Washington (CNN) -- The Federal Aviation Administration Wednesday proposed a $2.9 million fine against American Eagle Airlines for allegedly conducting more than 1,100 flights using planes with landing-gear doors that had not been repaired as prescribed by the FAA.
The proposed fine comes just weeks after the FAA proposed a $2.5 million fine against the airline for allegedly operating flights without adequately ensuring that the weight of baggage was properly calculated.
The Fort Worth, Texas-based American Eagle -- a regional affiliate of American Airlines -- flew four Bombardier regional jets on more than 1,100 flights between February and May 2008, with main landing-gear doors that had not been repaired as ordered by the FAA in August 2006, the FAA said.
"Following Airworthiness Directives [repair orders] is not optional," FAA Administrator Randy Babbitt said in a statement. "The FAA does not hesitate to levy fines if maintenance standards are violated."
American Eagle responded that it was disappointed in the FAA's actions, saying the airline did not endanger the public and it considered a fine unwarranted.

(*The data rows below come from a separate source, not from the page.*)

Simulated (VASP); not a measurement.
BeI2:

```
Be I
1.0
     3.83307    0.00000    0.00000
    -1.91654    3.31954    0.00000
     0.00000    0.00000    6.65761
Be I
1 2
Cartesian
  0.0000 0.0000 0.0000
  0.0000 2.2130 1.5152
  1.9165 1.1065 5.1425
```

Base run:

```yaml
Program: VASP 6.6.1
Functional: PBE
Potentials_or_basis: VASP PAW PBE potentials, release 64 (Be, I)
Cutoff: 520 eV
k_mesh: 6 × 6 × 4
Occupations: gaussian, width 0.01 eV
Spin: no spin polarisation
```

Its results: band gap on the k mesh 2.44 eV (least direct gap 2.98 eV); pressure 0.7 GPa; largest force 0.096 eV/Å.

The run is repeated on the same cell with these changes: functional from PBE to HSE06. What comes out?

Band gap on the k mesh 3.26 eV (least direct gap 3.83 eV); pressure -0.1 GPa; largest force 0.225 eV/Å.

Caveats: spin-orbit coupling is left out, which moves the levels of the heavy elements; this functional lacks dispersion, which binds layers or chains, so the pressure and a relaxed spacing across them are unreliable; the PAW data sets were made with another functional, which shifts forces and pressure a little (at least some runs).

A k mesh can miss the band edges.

The repair order required airlines to inspect landing-gear doors and take necessary action, fixing the doors or replacing them with new ones. In this case, American Eagle found damage on four aircraft, but rather than removing the doors as required, the airline repaired them while they remained on the planes.
American Eagle said it self-disclosed to the FAA that repairs were performed while the landing-gear doors remained on the aircraft, a process that the FAA and the aircraft manufacturer subsequently approved, the company said. American Eagle subsequently removed the landing-gear doors on each of the affected aircraft and repaired them in accordance with the Airworthiness Directive.
The airline said it will meet with the FAA to discuss the matter.
The proposed fines are the latest in a string of multimillion dollar fines the FAA has proposed against airlines for failing to follow repair orders. In October, the FAA proposed to fine US Airways $5.4 million and United $3.8 million for other maintenance violations.
In March, Southwest Airlines agreed to pay $7.5 million to settle a complaint that it flew unsafe planes.